About Mona-Lisa Haldane

Feb 2009

I believe that from inception, my brain was primarily wired for the Arts – Not Science! It wasn’t until a couple of years ago that “I returned to two of my first loves,” which are drawing and painting. I have painted with watercolor and acrylic, but oil has become my favorite medium.

I took drama classes for a few years in high school and was told I was a great actress. I not only played the leading role in drama and comedy, but I would write and directed plays. I was told to take a one-way flight to Hollywood on Career Day. For a teenager, that seemed quite a stretch.

I believe that from inception, my brain was primarily wired for the Arts – Not Science!
I also love music, I love to write my own songs and poems, and I love to draw and paint.
Indeed, that’s a lot! But it’s all art – I BREATHE ART!

Mona-Lisa Haldane is an interior decorator that loves to draw, paint and write.  She lives in South Florida.

If I had to choose which of the arts that I really love, it wouldn’t be one. It would have to be:

  • Poetry
  • Drawing
  • Painting

I’m Mona-Lisa Haldane; for many years, I have been an interior decorator. I live in south Florida with my husband and children.

It wasn’t until a couple of years ago that “I returned to two of my first loves,” which are drawing and painting. I have painted with watercolor and acrylic, but oil has become my favorite medium.

Before I do a painting, I read two of my own quotes that are posted in my studio.

  1. A picture says, “Hello.” However, a painting should enchant you to come in and stay for quite a while.
  2. An artist, when drawing, must capture every vital detail, yet it’s a great painter that will transform even the simplest drawings into powerful illusions that will be imprinted deep within our souls….I strive to be that great painter!

My journey into art formally started the first week of high school – and ended that first week…. An amazingly elegant woman entered the classroom, seemed like she was headed for the runway. She introduced herself as the art teacher. No one believed her. She instructed us to draw the funniest thing we had ever seen. I drew two deer kissing on a snow-capped mountain.

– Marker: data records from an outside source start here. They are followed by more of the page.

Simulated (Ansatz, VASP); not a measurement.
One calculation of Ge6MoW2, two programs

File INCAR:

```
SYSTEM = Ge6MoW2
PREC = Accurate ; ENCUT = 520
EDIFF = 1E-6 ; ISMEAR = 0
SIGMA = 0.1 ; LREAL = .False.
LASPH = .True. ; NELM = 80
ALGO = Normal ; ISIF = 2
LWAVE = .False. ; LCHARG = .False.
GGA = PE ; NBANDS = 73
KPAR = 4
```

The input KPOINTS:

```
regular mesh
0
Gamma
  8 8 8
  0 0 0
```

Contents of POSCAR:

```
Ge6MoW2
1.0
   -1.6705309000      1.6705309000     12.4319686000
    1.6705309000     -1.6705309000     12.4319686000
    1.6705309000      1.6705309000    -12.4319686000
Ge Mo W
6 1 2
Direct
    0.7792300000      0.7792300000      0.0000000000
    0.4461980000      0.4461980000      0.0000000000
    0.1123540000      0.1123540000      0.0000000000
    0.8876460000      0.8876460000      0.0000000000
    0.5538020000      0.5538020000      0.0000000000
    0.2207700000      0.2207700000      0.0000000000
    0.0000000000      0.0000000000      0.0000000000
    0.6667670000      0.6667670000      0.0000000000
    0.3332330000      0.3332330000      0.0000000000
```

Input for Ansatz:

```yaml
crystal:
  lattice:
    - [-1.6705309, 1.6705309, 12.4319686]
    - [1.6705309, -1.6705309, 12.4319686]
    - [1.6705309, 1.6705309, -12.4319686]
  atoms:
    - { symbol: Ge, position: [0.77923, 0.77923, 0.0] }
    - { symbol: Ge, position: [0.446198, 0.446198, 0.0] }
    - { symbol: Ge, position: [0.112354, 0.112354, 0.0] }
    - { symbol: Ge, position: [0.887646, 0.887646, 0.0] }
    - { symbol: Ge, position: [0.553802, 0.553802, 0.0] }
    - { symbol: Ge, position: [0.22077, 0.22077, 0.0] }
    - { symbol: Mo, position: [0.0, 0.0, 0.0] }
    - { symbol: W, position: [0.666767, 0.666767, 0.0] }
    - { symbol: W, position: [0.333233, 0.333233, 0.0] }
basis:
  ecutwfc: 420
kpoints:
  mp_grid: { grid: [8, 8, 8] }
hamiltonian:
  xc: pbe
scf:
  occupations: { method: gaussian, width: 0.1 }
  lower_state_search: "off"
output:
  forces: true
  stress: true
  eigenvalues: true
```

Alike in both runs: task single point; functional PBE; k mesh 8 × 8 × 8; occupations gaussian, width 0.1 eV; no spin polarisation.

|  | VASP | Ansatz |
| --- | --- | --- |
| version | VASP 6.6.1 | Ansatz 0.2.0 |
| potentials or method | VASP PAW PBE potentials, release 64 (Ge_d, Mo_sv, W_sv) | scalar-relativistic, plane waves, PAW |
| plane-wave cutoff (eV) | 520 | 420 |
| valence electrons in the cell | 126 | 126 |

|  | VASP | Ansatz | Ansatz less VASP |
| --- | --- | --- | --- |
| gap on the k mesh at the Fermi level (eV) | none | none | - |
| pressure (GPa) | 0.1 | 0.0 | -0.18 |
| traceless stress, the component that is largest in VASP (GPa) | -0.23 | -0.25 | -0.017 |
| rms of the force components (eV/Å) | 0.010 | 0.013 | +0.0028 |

I was pleased with what I drew. It was from the memory of what I had seen in books. She got up and went from student to student, staring at our drawings. She went and sat down in silence. We held our breaths. Mentally I was screaming, “Speak up, woman!” She made a general comment that the works she had seen weren’t all that bad. Our hearts fell.

Then she told me that I should think about seriously doing art because she believed I had a gift. I had happy butterflies in my stomach. To think that all the years of deliberate drawings, doodling, and coloring on the walls, in the bible at church, and on the floors at the doctor’s office – had paid off.

That evening my happiness was dashed at home when I told my grandmother – who had come to visit – what I thought was great news.

She told me to forget about drawing, that it was not real, it was all a dream going nowhere! She reiterated that people would laugh at me and that I would never get any respect. Moreover, it’s a man’s kind of dream! After such a brutal lecture, I forgot about drawing and my coloring as well.

Physically I attended art class, but mentally I was forever absent; I never again participated – barely. When the teacher approached me about taking advanced drawing lessons, I firmly told her no. I would watch other students who could barely draw stick figures progress. My heart was crushed, and my soul bled.

Eventually, I selected literature and drama classes as coping mechanisms. Ironically, while studying literature, I discovered a deep love for poetry that equaled my love of drawing. It wasn’t until my early thirties (almost two decades) after high school that I bought a few watercolor and drawing kits and started to draw and paint on my off-days from work and while the children were at school.

I did less than a dozen drawing lessons, about five watercolor lessons, and two acrylic lessons. It has pretty much been a self-taught trial-and-error affair. Finally, I started oil painting and have been hooked ever since. I have studied briefly under a master painter.

It seems like my years of mainly self-taught drawing have helped me somewhat whenever I paint. I still doodle, and I will always be writing poems; however, I have dedicated an immeasurable amount of time to oil painting.

Today here I am painting AND sharing it with the world! I’ve oftentimes pondered; If maybe my beloved grandmother was alive to see these paintings that I now present, What would she say? OR The fundamental question is; Had she still been around me, would I have ever finally delved into the things I had always held so dear to my heart, such as Poetry, Drawing, and Painting?